The The – Trilogy…The Inertia Variations review
By Classic Pop | January 29, 2018
Described in the recent documentary The Inertia Variations as the “biggest skiver on the planet”, Matt Johnson may have kept a low profile since 2000’s Naked Self, but he hasn’t been silent. There have been soundtracks, a single or two, a publishing house, and radio shows.
This beautifully packaged boxset underlines that further, even if second disc, also called The Inertia Variations, suggests otherwise, with Johnson reciting John Tottenham’s immobilised poetry with only minimal sound design for company: “I never say that I am working, only that I am trying to work.”

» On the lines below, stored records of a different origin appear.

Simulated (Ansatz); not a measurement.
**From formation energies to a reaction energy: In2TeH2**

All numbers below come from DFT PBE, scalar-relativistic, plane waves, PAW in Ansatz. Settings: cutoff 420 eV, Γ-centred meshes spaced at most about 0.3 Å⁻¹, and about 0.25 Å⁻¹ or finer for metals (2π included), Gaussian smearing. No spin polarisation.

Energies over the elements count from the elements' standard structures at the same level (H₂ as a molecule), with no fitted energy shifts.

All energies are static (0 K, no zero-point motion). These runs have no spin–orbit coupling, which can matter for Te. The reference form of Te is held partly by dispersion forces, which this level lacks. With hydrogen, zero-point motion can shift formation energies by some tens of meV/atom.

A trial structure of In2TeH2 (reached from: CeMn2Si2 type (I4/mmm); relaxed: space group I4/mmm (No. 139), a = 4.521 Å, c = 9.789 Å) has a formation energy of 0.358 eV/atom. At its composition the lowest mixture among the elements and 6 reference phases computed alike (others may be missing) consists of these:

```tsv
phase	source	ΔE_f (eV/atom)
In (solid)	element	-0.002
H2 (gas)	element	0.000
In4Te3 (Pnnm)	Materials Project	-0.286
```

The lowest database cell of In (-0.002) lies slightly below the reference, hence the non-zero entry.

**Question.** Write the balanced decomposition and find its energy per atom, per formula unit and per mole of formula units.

He adds that he’s “not even trying to try”, but third disc Midnight To Midnight contradicts this, too: its atmospheric musical vignettes (from The Inertia Variations documentary soundtrack and accompanying exhibition) are peppered with provocative, equally fascinating excerpts from political interviews for his Radio Cinéola election day broadcast.
If it’s songs you want, however, first disc The End Of The Day solves that, albeit in eccentric fashion: 11 cover versions of The The songs, plus recent 7” single, We Can’t Stop What’s Coming. Best is Thomas Feiner’s moody This Is The Day, but Meja Kullersten’s elegant Slow Emotion Replay and Charlotte Etc’s disquieting Bluer Than Midnight seal the deal.